The colour pink has numerous associations, but in Vienna it conjures up images of two city stalwarts: the Manner hazelnut wafer and the Aida chain of cafés. The latter promises reasonably-priced coffee and enough cakes and pastries to fill a fluffy unicorn.
- Famous for its distinctive branding
- Outlets throughout Vienna
- A Konditorei (confectionery) and café
- A touch cheaper than most of the well-known independent coffee houses
- See also: Vienna coffee houses | The Konditorei
A local review
With over 25 locations in Vienna, the Aida chain of cafés is an integral part of the city landscape. But this is not a traditional coffee house in the style of a Central or Hawelka.
For starters, Aida is more of a Konditorei and café, reflecting the company’s origins as a purveyor of fine confectionery back in the early 20th century.
The founder (Josef Prousek) started out with small premises in 1913 before expanding production to become the Chocolaterie u. Gross-Konditorei AIDA in 1921.
Aida’s subsequent history often intertwined with that of the country. For example, it famously produced doughnuts and ice cream for US troops in occupied Vienna post-WWII and was the first to install an espresso machine…thereby kicking off the city’s café-Konditorei tradition that runs alongside the coffee house one.

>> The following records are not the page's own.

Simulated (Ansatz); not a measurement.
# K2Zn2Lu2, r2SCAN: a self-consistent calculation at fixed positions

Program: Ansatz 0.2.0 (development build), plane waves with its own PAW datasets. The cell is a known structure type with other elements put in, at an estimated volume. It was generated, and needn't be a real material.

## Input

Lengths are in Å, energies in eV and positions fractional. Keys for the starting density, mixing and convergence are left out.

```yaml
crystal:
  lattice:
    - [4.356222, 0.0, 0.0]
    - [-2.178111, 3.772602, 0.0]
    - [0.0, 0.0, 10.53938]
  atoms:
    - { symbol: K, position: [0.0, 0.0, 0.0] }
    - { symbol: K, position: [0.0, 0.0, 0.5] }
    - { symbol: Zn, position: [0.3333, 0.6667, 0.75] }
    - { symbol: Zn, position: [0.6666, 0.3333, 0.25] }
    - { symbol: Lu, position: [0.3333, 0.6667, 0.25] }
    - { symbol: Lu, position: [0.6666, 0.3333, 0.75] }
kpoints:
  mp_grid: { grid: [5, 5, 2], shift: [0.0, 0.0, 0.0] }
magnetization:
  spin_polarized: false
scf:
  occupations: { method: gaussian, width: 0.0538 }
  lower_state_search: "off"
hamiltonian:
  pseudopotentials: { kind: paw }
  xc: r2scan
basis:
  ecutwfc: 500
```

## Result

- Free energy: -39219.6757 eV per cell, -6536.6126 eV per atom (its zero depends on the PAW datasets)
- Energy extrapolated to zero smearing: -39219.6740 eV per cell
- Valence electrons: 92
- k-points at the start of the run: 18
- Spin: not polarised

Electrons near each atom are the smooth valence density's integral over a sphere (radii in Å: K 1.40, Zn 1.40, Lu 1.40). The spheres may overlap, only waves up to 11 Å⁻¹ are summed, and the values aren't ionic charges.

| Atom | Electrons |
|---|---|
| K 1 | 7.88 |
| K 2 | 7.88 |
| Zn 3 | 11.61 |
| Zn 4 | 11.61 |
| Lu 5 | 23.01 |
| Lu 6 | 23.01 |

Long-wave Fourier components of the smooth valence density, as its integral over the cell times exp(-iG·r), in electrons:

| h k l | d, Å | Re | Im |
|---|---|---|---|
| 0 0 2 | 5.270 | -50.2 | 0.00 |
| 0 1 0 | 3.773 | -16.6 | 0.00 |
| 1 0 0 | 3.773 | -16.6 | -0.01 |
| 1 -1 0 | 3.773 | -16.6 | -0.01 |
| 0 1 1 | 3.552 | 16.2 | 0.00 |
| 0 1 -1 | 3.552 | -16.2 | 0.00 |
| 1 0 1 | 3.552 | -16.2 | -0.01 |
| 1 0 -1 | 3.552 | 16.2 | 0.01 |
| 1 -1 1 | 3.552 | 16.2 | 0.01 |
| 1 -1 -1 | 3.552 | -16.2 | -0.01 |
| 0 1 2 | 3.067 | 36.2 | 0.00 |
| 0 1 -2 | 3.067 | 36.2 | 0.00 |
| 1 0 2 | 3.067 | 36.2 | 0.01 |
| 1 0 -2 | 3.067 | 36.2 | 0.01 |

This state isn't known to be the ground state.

The company’s foundations in the world of pastries and sweet slices of joy is a good thing if you’re into cake with a side order of coffee, rather than coffee with a side order of cake. (My wife assures me the selection is excellent.)
Inside an Aida, you won’t find dark niches with upholstered furniture and marble tables. Instead, the locations tend to have a retro feel to them reminiscent of the 50s, 60s, or 70s, with plastic and glass dominating.
Nor do the staff wear the elegant black and white outfits of the coffee house. My (very friendly) waiter at the Opernring outlet bore his trays of sachertorte and cappuccinos dressed all in white, like a pastry chef, albeit with a pink collar. The waitress wore a pink skirt and white top.
Pink is very much the Aida colour and it’s everywhere, particularly in the logo, tabletops, and awnings that front the café.
The chain is popular with locals and enjoys a reputation as an excellent rendezvous for ladies of a certain age to swap stories over a reasonabky-priced coffee. The cappuccino certainly passed my quality test and arrived with an excellent froth on top.
Should you be a little intimidated by Vienna’s coffee menus, then Aida might be a life saver – their menu uses cutaway images of coffee cups to show you exactly what goes into each option. So if the thought of a double espresso with steamed milk, all topped with whipped cream, intrigues you, then you know to order an “Aida Melange”.
Another bonus is the option to buy Gusto Stückerl and Petits Fours, which mean smaller versions of cakes for those with more curiosity than appetite. And on top of the cakes and coffees, Aida has an all-day breakfast menu, salads, soups, sandwiches, snacks, ice cream, etc..
Is an Aida the best place to sit in timeless elegance with a book of poetry? Probably not. But for a decent cup of coffee and a great piece of cake that won’t cost the earth, it does an excellent job.
How to get to an Aida
As a chain, Aida has numerous outlets throughout the city, including one on Stephansplatz near the cathedral.
The one I went to most recently was at Opernring 7, above Karlsplatz subway station (on the U1, U2 and U4 lines). The location has a certain resonance given the name of the café chain: sit outside and enjoy the view of the State Opera House on the other side of the road.